Knowledge graphs: Encyclopaedias for machines

by Luciano Del Corro on in Natural Language Understanding

The term “knowledge graph” is becoming increasingly popular in the field of Artificial Intelligence (AI). The term itself is relatively new, but knowledge graphs have been around for decades. They initially emerged from the database community and were commonly referred as ontologies or knowledge bases. This post is intended to give an initial overview of knowledge graphs, their main components, and an insight into how fundamental they are to empower intelligent systems.

A knowledge graph can be intuitively described as an encyclopedia for machines. It consists of a formal description of certain knowledge that can be accessed and reasoned about by computers. As a book contains knowledge meant to be read by humans, a knowledge graph is specially formatted to be understood by computers.

Nowadays, knowledge graph construction is one of the hottest topics in AI. Its ultimate goal is to translate human generated knowledge (predominantly available in textual form like books, news, scientific papers, etc.) into formal representations that can be easily understood by machines.

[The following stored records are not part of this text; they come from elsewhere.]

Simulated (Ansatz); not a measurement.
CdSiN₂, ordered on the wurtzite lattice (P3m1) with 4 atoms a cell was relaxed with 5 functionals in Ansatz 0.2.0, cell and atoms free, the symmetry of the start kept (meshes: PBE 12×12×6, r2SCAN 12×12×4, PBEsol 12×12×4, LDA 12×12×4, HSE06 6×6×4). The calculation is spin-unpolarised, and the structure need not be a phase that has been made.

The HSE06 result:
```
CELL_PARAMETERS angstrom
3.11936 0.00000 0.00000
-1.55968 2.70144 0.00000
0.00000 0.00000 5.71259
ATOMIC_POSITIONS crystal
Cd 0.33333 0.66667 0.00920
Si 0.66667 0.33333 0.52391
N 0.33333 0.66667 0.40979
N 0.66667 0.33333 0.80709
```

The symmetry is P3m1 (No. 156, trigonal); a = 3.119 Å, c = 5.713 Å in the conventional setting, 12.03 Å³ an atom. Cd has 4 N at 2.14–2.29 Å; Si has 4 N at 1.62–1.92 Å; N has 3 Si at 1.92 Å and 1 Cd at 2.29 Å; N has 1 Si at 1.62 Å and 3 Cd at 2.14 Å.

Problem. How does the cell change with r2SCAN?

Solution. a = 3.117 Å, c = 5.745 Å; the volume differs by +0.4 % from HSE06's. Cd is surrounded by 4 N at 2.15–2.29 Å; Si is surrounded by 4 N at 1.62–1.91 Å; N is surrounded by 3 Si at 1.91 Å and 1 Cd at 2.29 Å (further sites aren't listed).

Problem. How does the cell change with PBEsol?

You might not have noticed yet, but knowledge graphs are already part of your life. Either by allowing you to directly search for information in your preferred search engine or by working in the background of your favorite applications. Apple’s Siri, Microsoft’s Cortana, Amazon Echo, or Google Now, for example, heavily rely on knowledge graphs to fulfill your requests. Many of the most popular specialized websites such as IMDb or TripAdvisor are built on top of knowledge graphs so they can be read by humans or computers alike. If you are a Facebook or Twitter user, you are yourself part of a knowledge graph that algorithms use to suggest you new contacts, posts or ads.

As said, what ultimately makes a knowledge graph distinct from any other information source is that it can be accessed directly by machines without any human intermediation. Since computers only understand formal language, the information contained in a knowledge graph is usually referred as structured data, as opposed to unstructured data (like plain text) only understandable to humans.

From a more technical aspect, a fundamental trade-off must be considered when designing a knowledge graph. On one side, a knowledge graph should be descriptive enough so that complex knowledge can be encoded; but on the other side, this description should be sufficiently simple so that the computer can handle it in a fast way. There is an important branch of AI focused on solving this question with major mathematical, philosophical and engineering challenges.

There are multiple definitions and descriptions of a knowledge graph according to the needs of the particular applications. For the purpose of this article, we will focus on a representation based on entities, relations, and facts.

Named entities, relations, facts and classes

Probably, the most popular approach to computationally encode knowledge is through the so-called entities and relations. In this view, a knowledge graph is just a set of entities (Lionel Messi, Argentina, etc.), a set of relations between those entities (<plays_for>, <was_born_in>), and a set of facts. Facts are the combination of the previous two (<Messi, plays_for, Argentina>).

Entities are mostly persons, organizations, locations or products. These are usually called named entities because they refer to real world objects (physical or abstract) that bear a name. Barack Obama, Hawaii, Greece, Batman, or iPhone 7 are examples of named entities.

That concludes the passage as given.